Defined Benefit

South Yorkshire Pension Fund has increased its allocation to property and placed greater emphasis on emerging market and high-yield debt as it searches for greater balance between risk and returns.

Schemes have increasingly looked to diversify their bond portfolios as well as looking to more illiquid assets in a search for yield and longer-term growth.

We also put money in when it became clearer that the recovery in property was not just limited to London and the South East

John Hattersley, South Yorkshire Pension Fund

The £5.6bn fund has placed greater emphasis on emerging market and high-yield debt within its bond portfolio.

Its holdings in index-linked bonds were reduced to £580m at March 31 2014 from just over £610m the previous year, according to its most recent annual report and accounts.

John Hattersley, fund director at South Yorkshire, said: “The yields are at historically low levels and we have got to be prudent, and [we] have seen expectations of where yields will go to eventually, so we don’t see any real reason to be committing ourselves to long-dated index-linked bonds."

It has a combined allocation of 4 per cent to both asset classes, with holdings valued at £170m at March 31 this year. 

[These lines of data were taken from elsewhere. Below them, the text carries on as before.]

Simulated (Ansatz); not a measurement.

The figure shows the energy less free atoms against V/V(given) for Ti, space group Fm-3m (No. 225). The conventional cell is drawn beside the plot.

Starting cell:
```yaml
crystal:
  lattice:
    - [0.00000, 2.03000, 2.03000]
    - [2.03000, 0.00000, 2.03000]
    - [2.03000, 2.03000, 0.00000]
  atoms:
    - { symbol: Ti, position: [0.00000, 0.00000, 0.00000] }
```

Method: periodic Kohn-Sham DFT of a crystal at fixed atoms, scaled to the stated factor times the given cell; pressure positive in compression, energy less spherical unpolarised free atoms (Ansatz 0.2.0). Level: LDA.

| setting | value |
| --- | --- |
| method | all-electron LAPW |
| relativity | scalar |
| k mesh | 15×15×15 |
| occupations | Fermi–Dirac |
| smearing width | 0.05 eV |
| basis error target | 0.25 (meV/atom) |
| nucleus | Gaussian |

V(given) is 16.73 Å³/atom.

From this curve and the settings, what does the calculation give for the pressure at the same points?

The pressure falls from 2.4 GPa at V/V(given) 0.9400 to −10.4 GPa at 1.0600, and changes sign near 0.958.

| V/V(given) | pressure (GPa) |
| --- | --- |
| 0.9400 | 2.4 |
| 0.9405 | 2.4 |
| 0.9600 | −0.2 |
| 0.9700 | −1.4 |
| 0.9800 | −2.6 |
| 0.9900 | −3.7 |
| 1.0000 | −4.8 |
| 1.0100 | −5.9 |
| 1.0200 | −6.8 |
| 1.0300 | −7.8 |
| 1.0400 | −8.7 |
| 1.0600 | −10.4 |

Hattersley said the scheme controls levels of volatility that can result from emerging market and high-yield debt by undertaking assessment of the credit risk and having “strict controls” in place as to how much money it allocates to these types of assets.

Tapan Datta, head of global asset allocation at consultancy Aon Hewitt, said currently most liquid asset classes are not cheap.

Datta said emerging market debt still looked like a reasonable buy, but high-yield debt is particularly vulnerable to a sell-off.

“It’s partly risen at the moment because high-yield has been a victim of the fact it’s been particularly popular recently,” said Datta.

The scheme also slightly increased its allocation to overseas equities to 40.3 per cent at March 31 2014 from 39.4 per cent the previous year, as it believes the asset class is a source of growth, Hattersley said.

Datta said ideally schemes should have reviewed their equity holdings around 12 to 18 months ago.

He said another drawback of high-yield debt is “when equities were tanking, high-yield performed quite poorly”.

However, he added: “The correlations¹ are an issue but high-yield is picking up other implications such as interest rate risk.”

While many illiquid assets such as property and infrastructure are a source of long-term growth, schemes could also look to hedge fund options such as global macro or managed futures, said Datta.

The scheme also increased its allocation to property to 10.7 per cent of assets, from 9.2 per cent at the same time the previous year, according to its annual report.

Speaking at the scheme’s annual meeting, Hattersley said it put more money into property due to the belief neither fixed income nor equity markets were fully pricing in the potential downside risks.

“We also put money in when it became clearer that the recovery in property was not just limited to London and the southeast,” said Hattersley. 

Simeon Willis, partner at consultancy KPMG, said while secondary property can be a source of growth for a scheme’s assets, its risk profile is on a par with equities.

“They tend to be quite concentrated portfolios; there’s active manager risk and there can be a reasonable amount of leverage as well,” he said.

Other assets, such as direct lending to medium-sized businesses, are still reasonably priced opportunities open to schemes looking for growth, he added.

Earlier this year, the West Midlands Pension Fund set aside £40m for a direct lending fund to provide finance to small and medium-sized businesses in the Birmingham area.

¹The original version of this article misquoted this word as "correlatives".